Gold sets record high above $1,040 in Europe
Gold surged to a record high above 1,040 per ounce on Tuesday, with buying fuelled by dollar weakness after a report, later denied, that Gulf Arab states were considering abandoning the US currency for oil trade.
Both spot gold prices and US gold futures have benefited from a convergence of factors including the dollar's decline, technical buying momentum and worries about potential inflation as central banks struggle to emerge from unprecedented fiscal stimulus measures. "In an environment where interest rates are virtually zero, the incremental cost of moving into gold is nil.
It stands to reason for investors that gold is more desirable," said Jack Ablin, chief investment officer at Harris private bank in Chicago. Spot gold hit a historic $1,043.45 per ounce and was last up 2.2 percent at $1,039.55, compared with $1,016.65 quoted late in New York on Monday. US gold futures hit a record high, while the metal also hit six-month highs when priced in sterling and euros, breaking above 700 euros an ounce for the first time since early April.
Peter Fertig, a consultant at Quantitative Commodity Research, said the final quarter was typically strong for gold, due to rising jewellery demand - a weaker than usual factor this year - and as the dollar is seasonally soft. Physical demand for the metal also trickled through. The largest gold exchange-traded fund, New York's SPDR Gold Trust, said its holdings rose 1.5 tonnes on Monday.
Traders said they were also seeing rising demand in India, the largest consumer of gold last year, ahead of the Diwali festival on October 19. Mark Cutifani, chief executive of AngloGold Ashanti, said he saw gold prices at $950-1,100 an ounce in the next 12 months, and they could break $1,100 if the US economy continued to dip and investment demand rises.

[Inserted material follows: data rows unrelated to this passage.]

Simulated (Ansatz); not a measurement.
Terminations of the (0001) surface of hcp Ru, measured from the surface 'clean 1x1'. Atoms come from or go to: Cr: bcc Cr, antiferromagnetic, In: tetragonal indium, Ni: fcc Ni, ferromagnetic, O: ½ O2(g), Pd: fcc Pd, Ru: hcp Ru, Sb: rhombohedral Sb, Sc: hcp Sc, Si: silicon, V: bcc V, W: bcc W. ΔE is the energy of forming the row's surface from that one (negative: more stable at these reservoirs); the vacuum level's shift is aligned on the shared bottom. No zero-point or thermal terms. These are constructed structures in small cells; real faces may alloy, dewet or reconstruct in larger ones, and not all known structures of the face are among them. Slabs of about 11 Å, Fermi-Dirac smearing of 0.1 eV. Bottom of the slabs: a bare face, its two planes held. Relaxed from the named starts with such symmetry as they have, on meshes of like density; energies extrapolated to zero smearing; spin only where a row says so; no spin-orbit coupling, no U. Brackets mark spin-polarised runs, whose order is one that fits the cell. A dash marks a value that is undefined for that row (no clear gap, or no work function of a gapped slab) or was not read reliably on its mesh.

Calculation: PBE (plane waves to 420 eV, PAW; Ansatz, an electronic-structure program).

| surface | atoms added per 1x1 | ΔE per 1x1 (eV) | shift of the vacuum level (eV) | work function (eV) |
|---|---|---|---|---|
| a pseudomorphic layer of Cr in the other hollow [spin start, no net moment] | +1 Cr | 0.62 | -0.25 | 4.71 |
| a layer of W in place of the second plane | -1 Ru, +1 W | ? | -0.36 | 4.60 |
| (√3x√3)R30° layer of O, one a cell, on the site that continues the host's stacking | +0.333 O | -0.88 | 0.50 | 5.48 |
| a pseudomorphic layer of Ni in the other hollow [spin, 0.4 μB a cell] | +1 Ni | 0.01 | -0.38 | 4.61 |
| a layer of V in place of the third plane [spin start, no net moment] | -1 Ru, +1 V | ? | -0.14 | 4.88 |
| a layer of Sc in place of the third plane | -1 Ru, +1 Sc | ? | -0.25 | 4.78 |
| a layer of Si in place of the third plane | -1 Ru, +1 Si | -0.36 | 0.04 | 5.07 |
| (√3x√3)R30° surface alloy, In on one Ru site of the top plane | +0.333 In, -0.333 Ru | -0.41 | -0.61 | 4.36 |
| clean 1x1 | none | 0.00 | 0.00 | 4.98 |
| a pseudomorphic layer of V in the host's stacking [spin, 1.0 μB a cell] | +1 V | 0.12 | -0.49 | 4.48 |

The yellow metal's gains helped lift silver to a two-week high of $17.36 an ounce as investors bought it as a cheaper proxy for gold. The precious and industrial metal was later at $17.33 an ounce against $16.59. Palladium hits its highest since August last year at $308.50 against $298.50. Platinum, the precious metal widely used in autocatalyst manufacturing, also benefited from gold's climb, as well as the better appetite for risk demonstrated by rising equity markets. Platinum was at $1,313 an ounce against $1,293.